Secret: The Locked Theatre

by | Mar 1, 2016 | daily prompt

Once upon a time, long ago, a great Eastern Berlin Orchestra came to town. I was a young reporter and my boss sent me to interview the conductor who was a Yugoslavian. It was at the beginning of the eighties. Then, Eastern Germany endured one of the harshest dictatorial communist regimes in Europe.

When I arrived to the theatre for the interview I found the back door locked, against the basic rules of safety. Some of the members of the Philharmonic Association who had organised the event were there puzzled and furious, trying to get in to greet the artists. There was no way. We knocked at the door and heard voices at the other side, but there was no answer to our calls. We had to go to the main door where de concert goers were entering the building, and made our way to the backstage area to see what was happening.

Four Party commissaries were in control of everything and they had given the order to lock all the doors. The orchestra conductor, who only a few minutes before had been all smiles for me and had told me to come to have our interview in his dressing room before the concert, suddenly turned sullen and uncooperative. All around us was silent. The musicians were not talking between them as is usual before going out to the stage. You could only hear some hurried whisper now and then.

Finally, they took their places on the stage, the audience clapped,and the concert began. In a moment, all those mysterious men and women get transformed by the music. Their faces relaxed, reflecting the emotions of the beautiful melodies and powerful rhythms emerging from the instruments they were playing. Tchaikovsky.

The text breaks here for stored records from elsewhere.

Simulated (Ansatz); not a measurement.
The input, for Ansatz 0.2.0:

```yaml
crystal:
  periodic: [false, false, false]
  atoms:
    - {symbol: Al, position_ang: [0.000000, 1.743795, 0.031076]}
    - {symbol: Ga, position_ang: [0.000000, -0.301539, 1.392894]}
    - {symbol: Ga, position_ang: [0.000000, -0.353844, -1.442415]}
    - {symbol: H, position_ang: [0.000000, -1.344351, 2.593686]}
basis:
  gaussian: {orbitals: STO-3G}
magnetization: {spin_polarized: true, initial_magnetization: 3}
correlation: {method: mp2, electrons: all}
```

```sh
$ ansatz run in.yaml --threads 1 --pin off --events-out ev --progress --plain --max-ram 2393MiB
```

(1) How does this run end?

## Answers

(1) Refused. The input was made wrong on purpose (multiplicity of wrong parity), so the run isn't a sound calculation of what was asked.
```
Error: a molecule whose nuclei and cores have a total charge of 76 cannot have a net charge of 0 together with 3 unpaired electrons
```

But when the magic of the music finished, and I came back to the backstage area their expressions had changed. The sight was pretty sad. The musicians, with their elegant, black suits covered by old ,grey raincoats, were waiting in line in front of the back door where the commissaries were waiting with a list. No one spoke. Everyone looked down. One commissary opened the door and made them pass one by one while other checked the list and a third one controlled how they were boarding an old bus.

We only discovered the secret of all that tension when they all were gone: That night three musicians had deserted. They took advantage of the tour to flee from their country and ask for asylum. The commissaries locked the theatre to avoid more desertions and control better the rest of the musicians.

Secret

2 Comments

  1. angloswiss

    Although I was living in in a non-communist country, I remember the time of the deflections to the West, Rudolf Nureyev to name just one. It was happening all the time. Probably the whole orchestra would have liked to deflect at the time, but they probably had families in their own country. It was a sad time.

    Reply
    • Olga Brajnović

      Yes, it was. We’ve seen many changes in our lifetimes. I guess the younger bloggers will think I’m a dinosaur.